Garafolo
If you were a celebrity in New York during the sixties, chances are some famous eatery would name a menu item after you. The Stage Delicatessen did it, as did many another well known restaurants. Such was my lot that a fine little Italian restaurant in the heart of Little Italy, a “farmiglaria” (which means something like “a place of home cooking,”) named an air conditioner after me.
It happened this way. We were downtown and George Vigiana, my sound man, apologetically suggested that “Il Puglia,” a very modest farmaglaria on Hester Street, was easy on the pocketbook and a gourmand’s delight. He also insisted that the food was inspired. We were in “Little Italy” on some assignment or another and headed for this gastronomic emporium.
Georgie was absolutely right, and he hadn’t mentioned the table wine, which was a buck a bottle and the equal of many in much pricier restaurants. The small, very plain place was presided over by Garafolo Garafolo, the patriarch of the Garafolo family, his wife, who watched him and the customers, and son Joey, who worked like six men and was very devoted to his father.
In those days, television crews frequently changed reporters daily. Since I had a new crew several times a week, and frequent assignments at City Hall, we would show up, have the motorcycle courier pick up the film and dine like Henry VIII, if Henry had been Italian instead of very English. Friday afternoons were the best times and soon other reporters started dropping in because the crew members knew the place and would recommend it.
After a while some police brass came to hear of it from the reporters, as did a handful of politicians who liked to show off their peasant origins. It got so that we would try various excuses, would use any pretext, to get down near Little Italy on Friday afternoon. We would call the desk and tell them we were wrapping a story when in actuality we were already on our second course at the restaurant. It made for warm and wonderful afternoons.

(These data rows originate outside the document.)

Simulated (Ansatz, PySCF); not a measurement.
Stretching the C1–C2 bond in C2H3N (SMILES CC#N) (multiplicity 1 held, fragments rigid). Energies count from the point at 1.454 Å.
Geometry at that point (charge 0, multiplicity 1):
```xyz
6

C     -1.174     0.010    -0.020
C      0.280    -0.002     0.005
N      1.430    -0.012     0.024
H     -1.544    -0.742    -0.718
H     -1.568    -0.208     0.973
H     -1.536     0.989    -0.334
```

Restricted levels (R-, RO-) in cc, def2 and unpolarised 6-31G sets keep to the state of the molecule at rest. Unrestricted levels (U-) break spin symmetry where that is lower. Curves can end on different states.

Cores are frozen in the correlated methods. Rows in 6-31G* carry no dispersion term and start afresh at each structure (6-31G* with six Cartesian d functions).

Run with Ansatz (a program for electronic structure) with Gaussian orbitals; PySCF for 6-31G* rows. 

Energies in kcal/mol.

I liked the Garafolo family. They got used to our sometimes raucous ways and everyone was happy, especially after those bottles of wine would appear on the table, the bottles with the labels removed. The next logical step was to improve the house coffee with a little touch of Anisette (they didn’t have a liqueur license) and that’s where I ran afoul of Mama Garafolo. Papa, for some reason, wasn’t supposed to drink, but I would catch his eye when we hoisted the fortified coffee cups, and knew his longing. I felt it was my Christian duty to include him in our small feasts, after all, it was his restaurant’s cooking that was the basis for our enjoyment, that and those wonderful low prices.
Soon belts of Anisette would mysteriously appear in his coffee cup. He would smile, look around to make sure Mama wasn’t watching, then raise his cup in toast to the general company, but his eyes would focus on me.
Now Bobby McCarthy was one of the smartest assignment editors in the business, having spent too many boozy years in the Daily News, he knew the city well. Although no one believes this, he had a sandwich sitting in front of him with one bite taken out. Nobody looked closely but after I saw it for the second time, I realized something was going on. He would raise it to his mouth, then return it to the desk as if he had changed his mind about taking another bite. When his back was turned that second day, I grabbed it and discovered it was soft plastic and contained booze. The means of draining it was a small nipple at the center section of the bite.
Bobby never got caught and it became my bounden duty to bring him at least two bottles of the aforementioned table wine when I returned to 30 Rockefeller Plaza and the newsroom on the sixth floor. Bobby would smile benignly, overlook some of my minor transgressions and peace would rain for at least a couple of hours. Such was life at WNBC TV, CH. 4, in New York in the sixties.
Meanwhile, business was really booming in Il Puglia and both Poppa and Joey felt I had something to do with it. One day I was told that they had decided to name the brand new, rather noisy, but welcome, air conditioner after me. I was bemused and accepted it as an honor, which it was meant to be. Gabe Pressman got a sandwich named after him at a famous delicatessen and even if an A.C. unit wasn’t in the same league, it was something, right?
Well, as I said, business really took off and Joey got in the habit of tucking a bottle of that famous wine under my arm as I left. I always smiled and said thanks and meant it. I didn’t think a dollar bottle of wine would violate my journalistic ethics. I always believed that they made it in the basement with lots of heavy set ladies stomping around in these giant vats. What a romantic. The wine was actually made in Harlem and that caused a lot of talk.
Such wonderful things have their own time and pace and my idyll in Il Puglia was interrupted by the War in Vietnam and a divorce the day after I returned home in late 1968. I went on a terrible, downward slide which bottomed out years later. But I never forgot Il Puglia and was not surprised to hear it had prospered greatly, was triple the size it used to be, and that Poppa had passed on.
Twenty years later, with Lois, my bride of fifteen years, I returned to Little Italy one night and the place was unrecognizable, with huge cars having prestige or government plates crowding local streets. We went in, sat, ordered the still delicious food and I thought back to the wild and wonderful sixties in New York. I was staring at a huge oil painting of Poppa, which dominated the room, when Joey came over, gave me a big hug and I introduced him to my wife and daughters. We both felt the touch of some wonderful years. He spent more time than he should have at our table, talked for half an hour, and left.
As we opened the door, a waiter came over and handed me a paper bag and I knew what it contained. I said, “Grazia,” he said, “Prego,” and I walked back to the car feeling that some things, and some people, don’t change that much and surreptitiously wiped my eyes.